Detainment of San Francisco AIDS Activists Accused of Threatening Officials Divides Advocates Concerned About Free Speech
AIDS advocates are divided over the detainment of two San Francisco AIDS advocates being held in lieu of a combined $1.1 million bail on charges of harassing, stalking and threatening city health officials, AIDS researchers and San Francisco Chronicle reporters, the Los Angeles Times reports. Some advocates, while disagreeing with the men's tactics and message, fear that the case could set a precedent for limiting free speech and have signed an Internet petition protesting their high bail amount and the felony charges against them (Ornstein, Los Angeles Times, 12/28). Gay activist Michael Petrelis and David Pasquarelli, a spokesperson for the group ACT UP/San Francisco, which does not believe HIV causes AIDS, were arrested in November for allegedly making and encouraging harassing phone calls to city public health officials, AIDS researchers, reporters and their families. The men reportedly feared that statistics released this fall by the San Francisco Department of Public Health, which showed a tenfold increase in syphilis cases among gay men from 1998 to 2001, would be used to support an initiative to quarantine gay men who repeatedly engage in unprotected sex. Dr. Jeffrey Klausner, head of the health department's STD prevention unit, whom the men described as a "raving homophobe," had discussed quarantines as a method of HIV prevention in an earlier interview with the Washington Monthly, but never said that he or the department supported quarantine measures. Petrelis and Pasquarelli, who questioned the accuracy of the syphilis figures, saying that the statistics were "concocted to keep federal money flowing into the city," admit emailing the home phone numbers of Klausner and other officials to other activists and encouraging them to "barrage them with calls protesting 'Dr. Josef Mengele K-K-Klausner and his call for quarantining gay men with HIV.'" San Francisco District Attorney Terence Hallinan compared the phone calls to "act[s] of terrorism," and Rep. Nancy Pelosi (D-Calif.) has asked the FBI to start a federal investigation into the harassment (Winter, New York Times, 12/24). Petrelis and Pasquarelli deny ever making threats.
An Excessive Punishment?
Since Petrelis' and Pasquarelli's arrest, about 200 people have signed an "open letter" on the Internet saying that the bail -- set at $500,000 for Petrelis and $600,000 for Pasquarelli -- is too high and that the charges against them are "overblown." William Dobbs, a New York AIDS activist who drafted the letter, said the bail is higher than that typically reserved for suspected murderers and rapists, but Reginald Smith, a manager in the San Francisco district attorney's office, said the bail is "consistent with standard judicial practice" and is warranted because the men continued to make threats after being warned to stop. Many gay and AIDS activists have signed the petition even though they disagree with the men's message and tactics. "I, like everyone I know, abhor most of the messages and tactics. However ... I fear the bullying of protestors," Tony Award-winning playwright and actor Harvey Fierstein said. Steve Ault, a "longtime" gay activist who helped organize the 1979 gay march on Washington, D.C., said he is "concerned that their civil liberties are being denied," explaining that "[w]hen the word terrorism is used to describe what they have done, I think it's way out of place." Judy Greenspan, a San Francisco-area prisoner rights advocate who received threatening calls from ACT UP/San Francisco, called the men's tactics "totally misguided," but signed the petition because she fears the case will be "used against all of us that protest the actions of the government."
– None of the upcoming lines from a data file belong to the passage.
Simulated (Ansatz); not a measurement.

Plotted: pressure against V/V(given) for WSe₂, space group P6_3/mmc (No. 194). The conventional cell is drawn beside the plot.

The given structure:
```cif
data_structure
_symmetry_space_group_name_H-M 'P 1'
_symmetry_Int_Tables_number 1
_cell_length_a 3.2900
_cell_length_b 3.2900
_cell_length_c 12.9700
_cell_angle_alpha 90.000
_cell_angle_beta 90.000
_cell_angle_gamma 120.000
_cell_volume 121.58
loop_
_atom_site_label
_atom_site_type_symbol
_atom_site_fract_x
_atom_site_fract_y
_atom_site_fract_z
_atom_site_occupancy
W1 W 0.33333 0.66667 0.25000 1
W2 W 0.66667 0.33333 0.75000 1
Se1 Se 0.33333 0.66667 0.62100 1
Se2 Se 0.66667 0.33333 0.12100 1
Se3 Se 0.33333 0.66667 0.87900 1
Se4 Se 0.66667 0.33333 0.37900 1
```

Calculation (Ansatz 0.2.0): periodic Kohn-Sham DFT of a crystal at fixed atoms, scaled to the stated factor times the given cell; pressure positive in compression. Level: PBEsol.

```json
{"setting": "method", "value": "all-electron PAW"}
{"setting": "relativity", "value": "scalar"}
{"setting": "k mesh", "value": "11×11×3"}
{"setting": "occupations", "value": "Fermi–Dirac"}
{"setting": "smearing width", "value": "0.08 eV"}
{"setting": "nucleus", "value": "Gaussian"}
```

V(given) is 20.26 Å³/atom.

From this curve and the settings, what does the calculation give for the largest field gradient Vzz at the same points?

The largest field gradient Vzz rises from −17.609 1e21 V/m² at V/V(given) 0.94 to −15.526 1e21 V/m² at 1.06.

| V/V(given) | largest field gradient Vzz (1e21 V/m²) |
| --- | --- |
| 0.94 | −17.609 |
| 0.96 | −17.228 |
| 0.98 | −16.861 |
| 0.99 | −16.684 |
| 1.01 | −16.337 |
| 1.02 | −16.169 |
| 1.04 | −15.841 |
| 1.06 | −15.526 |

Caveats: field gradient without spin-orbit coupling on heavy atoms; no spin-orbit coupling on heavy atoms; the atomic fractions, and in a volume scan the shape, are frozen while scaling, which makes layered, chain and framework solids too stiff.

Right Where They Belong, Others Say
Other activists say the men are getting exactly what they deserve, the Times reports. Kate Sorensen, a Philadelphia AIDS activist who was arrested and held on $1 million bond for protesting at last year's Republican National Convention, refused to sign the petition, saying Petrelis and Pasquarelli are "damaging the good work that real AIDS activists have done" through their criticism of prevention efforts. "I will fight for our right to demonstrate. I will fight for our right to free speech. I will fight this police state, but I will not fight for you," she wrote in an Internet message to the men (Los Angeles Times, 12/28). Petrelis' and Pasquarelli's trial will resume later this month (New York Times, 12/24).